April 21 (Bloomberg) -- Gold futures fell to a two-week low in New York as signs of an improving U.S. economy reduced the appeal of haven assets.
Orders for capital equipment such as computers and machinery probably climbed in March by the most in four months in the U.S., an April 24 report may show. Gold has dropped 7.5 percent from a six-month high on March 17, partly as investors assessed prospects for further cuts in monetary stimulus by the Federal Reserve amid signs of gains in the labor market.
“There is not much interest in gold as the U.S. economic conditions improve,” George Gero, a vice president and precious-metal strategist in New York at RBC Capital Markets, said in a telephone interview. “The physical buyers are also waiting on the sidelines to see if there will be further reduction in prices.”
Gold futures for June delivery fell 0.4 percent to settle at $1,288.50 an ounce at 1:35 p.m. on the Comex in New York. Earlier, the price touched $1,281.80, the lowest for a most-active contract since April 2. Last week, the metal declined 1.9 percent to $1,293.90, closing below the 200-day moving average.
The Fed in March reduced the monthly pace of bond purchases by $10 billion to $55 billion, and signaled additional cuts in “further measured steps.” Gold jumped 70 percent from December 2008 to June 2011 as the Fed bought debt and cut interest rates to a record in a bid to boost the economy.

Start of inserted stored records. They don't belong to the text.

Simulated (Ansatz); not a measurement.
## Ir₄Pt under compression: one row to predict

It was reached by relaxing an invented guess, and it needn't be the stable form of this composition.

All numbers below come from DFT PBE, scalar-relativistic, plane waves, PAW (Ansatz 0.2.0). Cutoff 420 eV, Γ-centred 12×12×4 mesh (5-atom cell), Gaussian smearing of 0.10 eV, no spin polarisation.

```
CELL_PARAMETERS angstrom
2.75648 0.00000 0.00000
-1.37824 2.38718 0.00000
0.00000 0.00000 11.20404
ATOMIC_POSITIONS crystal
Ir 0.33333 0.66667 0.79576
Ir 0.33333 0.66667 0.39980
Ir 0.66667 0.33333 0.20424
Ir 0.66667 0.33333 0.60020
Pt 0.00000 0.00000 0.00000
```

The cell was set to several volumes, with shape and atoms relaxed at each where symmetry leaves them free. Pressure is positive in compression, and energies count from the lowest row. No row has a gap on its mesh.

Hedge funds reduced bullish bets on the metal for the fourth week, the longest slump this year.
In the week ended April 15, the net-long position contracted 8.5 percent to 90,137 futures and options, the lowest since mid-February, government data showed on April 18. Bets on lower prices more than doubled in the past month.
Silver futures for May delivery declined 1.3 percent to $19.351 an ounce on the Comex.